Basically I have a struct with the definition
#define BATCH_SIZE 8
#define BATCH_SIZE_LOG 3
//#define BATCH_MASK 0x7070707070707070
// for the sake of understanding the ASM turn this into a no-op
#define BATCH_MASK (~(0UL))
struct batcher {
uint8_t indexes[8];
uint64_t vals[8 * BATCH_SIZE];
uint32_t __attribute__((noinline))
push(const uint64_t i, const uint64_t v) {
if(__builtin_expect(indexes[i] < (BATCH_SIZE - 1), 1)) {
vals[8 * i + indexes[i]++] = v;
return 0;
}
return 1;
}
uint32_t __attribute__((noinline))
claim(const uint64_t i) {
if(__builtin_expect(indexes[i] == (BATCH_SIZE - 1), 1)) {
indexes[i] = 8;
return 0;
}
return 1;
}
uint32_t
can_pop() const {
if(*((uint64_t *)(&indexes[0])) & BATCH_MASK) {
return 1;
}
return 0;
}
uint64_t __attribute__((noinline))
pop() {
if(__builtin_expect(can_pop(), 1)) {
const uint32_t idx = _tzcnt_u64(*((uint64_t *)(&indexes[0])) & BATCH_MASK) >> BATCH_SIZE;
return vals[8 * idx + --indexes[idx]];
}
return 0;
}
};
What I am curious about is whether pop
can be implemented with only 1 memory load from indexes
(so 2 total, 1 from indexes
and 1 from vals
)
The first memory load is to interpret all of indexes
as a uint64_t
so that I can check if it is non 0, and if so use one of those indexes.

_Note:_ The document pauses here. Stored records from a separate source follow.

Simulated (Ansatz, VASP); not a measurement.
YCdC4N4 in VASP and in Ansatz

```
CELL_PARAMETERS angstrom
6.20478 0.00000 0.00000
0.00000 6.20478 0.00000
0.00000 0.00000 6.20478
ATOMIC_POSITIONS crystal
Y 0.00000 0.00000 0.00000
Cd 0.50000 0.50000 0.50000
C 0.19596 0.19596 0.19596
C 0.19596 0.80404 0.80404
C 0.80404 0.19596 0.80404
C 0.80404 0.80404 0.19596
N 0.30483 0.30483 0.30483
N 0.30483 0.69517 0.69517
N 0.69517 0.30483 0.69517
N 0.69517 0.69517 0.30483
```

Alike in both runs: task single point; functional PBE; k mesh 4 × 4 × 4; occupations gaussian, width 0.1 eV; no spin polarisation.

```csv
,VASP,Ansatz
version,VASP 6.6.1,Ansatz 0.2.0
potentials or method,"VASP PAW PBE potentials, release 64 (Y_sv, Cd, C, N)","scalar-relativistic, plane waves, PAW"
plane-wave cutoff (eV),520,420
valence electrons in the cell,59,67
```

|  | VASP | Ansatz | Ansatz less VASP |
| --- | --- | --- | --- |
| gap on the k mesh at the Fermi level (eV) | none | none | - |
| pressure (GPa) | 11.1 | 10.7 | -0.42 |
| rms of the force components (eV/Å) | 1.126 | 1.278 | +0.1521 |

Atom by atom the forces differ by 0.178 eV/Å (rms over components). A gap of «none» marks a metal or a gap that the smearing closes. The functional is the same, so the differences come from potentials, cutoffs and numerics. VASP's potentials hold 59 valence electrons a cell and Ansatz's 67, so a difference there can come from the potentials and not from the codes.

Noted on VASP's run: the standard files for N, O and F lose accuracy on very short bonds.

I have been looking at the assembly output here
which has implements pop
with
batcher::pop():
movq (%rdi), %rax // first load from indexes
testq %rax, %rax
jne .L11
ret
.L11:
xorl %edx, %edx
movzbl (%rdi,%rdx), %eax // second load from indexes
decl %eax
movb %al, (%rdi,%rdx)
movzbl %al, %eax
movq 8(%rdi,%rax,8), %rax
ret
The way the compiler implements this is one from from %(rdi)
to %rax
for the interpretation as a uint64_t
(testing if there are any non 0 indexes) and a second load if the condition passes loading the calculated uint8_t
index.
I am wondering if there is a way to implement pop
in assembly (what I will be doing) without two loads. I know I could accomplish the same logic with shifting / masking on the result from the first load. What I am specifically wondering is if there is a way for me to index into the uint64_t
resulting from the first load as if it where is uint8_t[8]
array.
My guess is that this is not possibly because register don't have a memory address so it doesn't fully make sense to be able to do that but I might be missing some instruction made specifically for isolating bytes in a uint64_t
or some way that the assembly implementation of pop
could be refactored to enable this.
Note: I am limited to the instruction sets available on Intel Skylake.
If anyone has any ideas I would appreciate them. Thank you!